My question was postponed six times, because it seemed the Ministry of Justice was trying to find statistics. An official of the Judicial Services Commission, last year, before the appointment of what I hope will be an active new broom to sweep the place clean, told me the judiciary did not keep details of those it committed into custody in such cases. This is strange, given the statutory requirement that magistrates visit places of custody, but this was not an obligation taken seriously, except by a few dutiful individuals, who were usually promptly transferred for their pains. Thankfully, it has now been announced that magistrates have been appointed to visit prisons (and, I hope, Remand Homes), and though I would have preferred it rather being entrenched that those who commit people should also take responsibility for what happens to them, I will not complain if these specially designated magistrates at least look into the welfare of those the State has incarcerated.

My question was finally answered on the 22nd of February, but the answer I got was that statistics were not available. This means that the State in effect admits people have got lost in the system it enforces. We have long known this, but now that it has been officially granted, perhaps the State will be spurred to do something about this neglect. I have written accordingly to the Minister of Justice, but I suspect it will be a long time again before I get a response.

It is for that reason that the constant attention to such inadequacies evinced by IHR is so important, and I hope its engagement on the subject with the Human Rights Commission, which our committee assists in, will continue. Unfortunately the energy the Commission displayed soon after it was appointed, as exemplified by its visit to Welikada and the strong recommendations made at the discussion convened afterwards, seems to have faded, but I suppose we have to keep trying, and hope it will revive.

Meanwhile IHR has also drawn our attention to another grave problem, namely the plight of youngsters in Remand Homes, for whom no provision is made for a productive life after they are released. The report they sent in suggests that sometimes youngsters are absorbed by the religious organizations which run such homes, Buddhist and Hindu as well as Christian, because there is no alternative. Given that the homes to which they should be returned were dysfunctional in the first place, which is why they were taken into care, and that no remedial action was taken, it would serve no purpose to send them back there – if indeed there were still a home that could take them in.

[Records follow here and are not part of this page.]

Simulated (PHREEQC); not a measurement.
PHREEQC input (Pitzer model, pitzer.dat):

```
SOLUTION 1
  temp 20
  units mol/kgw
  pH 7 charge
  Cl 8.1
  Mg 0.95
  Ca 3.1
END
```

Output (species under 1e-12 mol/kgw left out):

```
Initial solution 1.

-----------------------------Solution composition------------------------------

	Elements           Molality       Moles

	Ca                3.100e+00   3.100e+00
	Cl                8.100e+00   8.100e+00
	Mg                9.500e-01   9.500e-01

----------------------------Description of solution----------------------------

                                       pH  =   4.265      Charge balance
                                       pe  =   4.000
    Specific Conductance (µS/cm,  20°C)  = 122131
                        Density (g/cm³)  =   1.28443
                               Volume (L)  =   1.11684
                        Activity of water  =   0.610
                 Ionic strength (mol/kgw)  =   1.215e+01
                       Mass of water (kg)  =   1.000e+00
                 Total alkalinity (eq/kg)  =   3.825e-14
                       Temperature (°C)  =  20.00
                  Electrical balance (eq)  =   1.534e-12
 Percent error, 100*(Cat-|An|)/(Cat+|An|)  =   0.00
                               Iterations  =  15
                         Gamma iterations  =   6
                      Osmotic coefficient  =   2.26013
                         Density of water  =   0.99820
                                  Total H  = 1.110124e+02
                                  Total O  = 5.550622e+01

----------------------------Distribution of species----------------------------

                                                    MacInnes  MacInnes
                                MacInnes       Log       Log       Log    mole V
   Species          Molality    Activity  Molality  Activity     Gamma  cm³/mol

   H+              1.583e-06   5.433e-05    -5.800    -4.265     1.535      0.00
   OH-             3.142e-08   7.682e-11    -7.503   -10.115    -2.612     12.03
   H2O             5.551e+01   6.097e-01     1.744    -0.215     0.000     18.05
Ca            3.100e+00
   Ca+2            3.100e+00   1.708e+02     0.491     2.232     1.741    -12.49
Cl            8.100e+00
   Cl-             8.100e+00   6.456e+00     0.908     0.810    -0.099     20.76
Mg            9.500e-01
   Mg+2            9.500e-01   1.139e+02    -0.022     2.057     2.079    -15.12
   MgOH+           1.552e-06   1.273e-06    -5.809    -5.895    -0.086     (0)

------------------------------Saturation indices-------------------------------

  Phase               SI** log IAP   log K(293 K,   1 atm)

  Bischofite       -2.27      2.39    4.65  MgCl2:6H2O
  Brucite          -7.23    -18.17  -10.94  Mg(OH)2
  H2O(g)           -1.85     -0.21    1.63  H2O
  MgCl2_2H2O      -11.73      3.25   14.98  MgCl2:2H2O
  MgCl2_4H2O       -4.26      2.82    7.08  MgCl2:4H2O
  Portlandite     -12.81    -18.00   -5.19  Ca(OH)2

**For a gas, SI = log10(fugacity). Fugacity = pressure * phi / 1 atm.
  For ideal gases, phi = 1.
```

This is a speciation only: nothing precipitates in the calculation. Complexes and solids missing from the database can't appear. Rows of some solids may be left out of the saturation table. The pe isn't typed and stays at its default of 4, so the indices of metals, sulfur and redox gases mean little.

I have written then, to the head of the National Child Protection Authority, to suggest not only preparation programmes for families, to include psychosocial support, but also vocational training to give youngsters opportunities to build their own lives. Given the energy of the NCPA now, and its concern with care, as opposed only to punitive action for abuses, I hope that productive plans will be forthcoming. The present decision of the Ministry of Education to pay greater attention even in schools to vocational and technical training bodes well for the future, and I am sure agencies such as ILO and UNICEF will also be able to contribute both to planning and to implementation. But whether the concerted efforts needed will be forthcoming remains to be seen.